Last month we reported on an Employment Appeals Tribunal (EAT) case where a claimant failed in her claim for unfair dismissal after she was dismissed for drinking coffee in her workplace, in breach of a workplace regulation. Another very recent case demonstrates the EAT applying similar principles regarding dismissal for theft in the workplace. (Peter Byrne v Keelings Logistics Limited UD829/2013).
The claimant in the case was a warehouse operative. During a routine review of CCTV footage, the claimant was viewed acting suspiciously beside a cage. An investigation was launched into alleged tampering of stock and subsequent eating of a product. A disciplinary process was commenced on foot of which the decision was made to dismiss the claimant.

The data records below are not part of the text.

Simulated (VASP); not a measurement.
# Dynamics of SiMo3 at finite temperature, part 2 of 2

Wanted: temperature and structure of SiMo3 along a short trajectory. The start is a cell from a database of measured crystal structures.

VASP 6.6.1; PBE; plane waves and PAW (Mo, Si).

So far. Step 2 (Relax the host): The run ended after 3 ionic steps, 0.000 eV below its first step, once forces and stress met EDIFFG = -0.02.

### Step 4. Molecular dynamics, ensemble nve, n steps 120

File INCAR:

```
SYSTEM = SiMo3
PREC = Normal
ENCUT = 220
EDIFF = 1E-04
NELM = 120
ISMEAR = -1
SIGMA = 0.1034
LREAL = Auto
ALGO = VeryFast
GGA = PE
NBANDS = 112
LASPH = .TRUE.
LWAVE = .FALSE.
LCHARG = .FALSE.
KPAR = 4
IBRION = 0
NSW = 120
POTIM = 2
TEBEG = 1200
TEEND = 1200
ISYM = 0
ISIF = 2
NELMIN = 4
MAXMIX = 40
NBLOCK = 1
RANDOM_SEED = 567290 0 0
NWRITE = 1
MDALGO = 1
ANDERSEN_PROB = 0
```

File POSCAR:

The EAT found that there were no procedural defects such as might render the dismissal unfair. It then looked at the issue of proportionality and whether the sanction imposed was proportionate. The EAT accepted the respondent's argument that its business operations are predicated on a very high level of trust existing in the business and its third party suppliers. Any breach of this trust could have a very damaging effect on the business and its working relationships. On foot of this, the EAT upheld the zero tolerance policy as reasonable.
This is another useful case for retail employers as it supports a zero tolerance policy towards theft of any kind in the business. It also serves as a reminder of the critical importance of affording fair procedures prior to any dismissal, if an employer is to succeed on the substantive ground.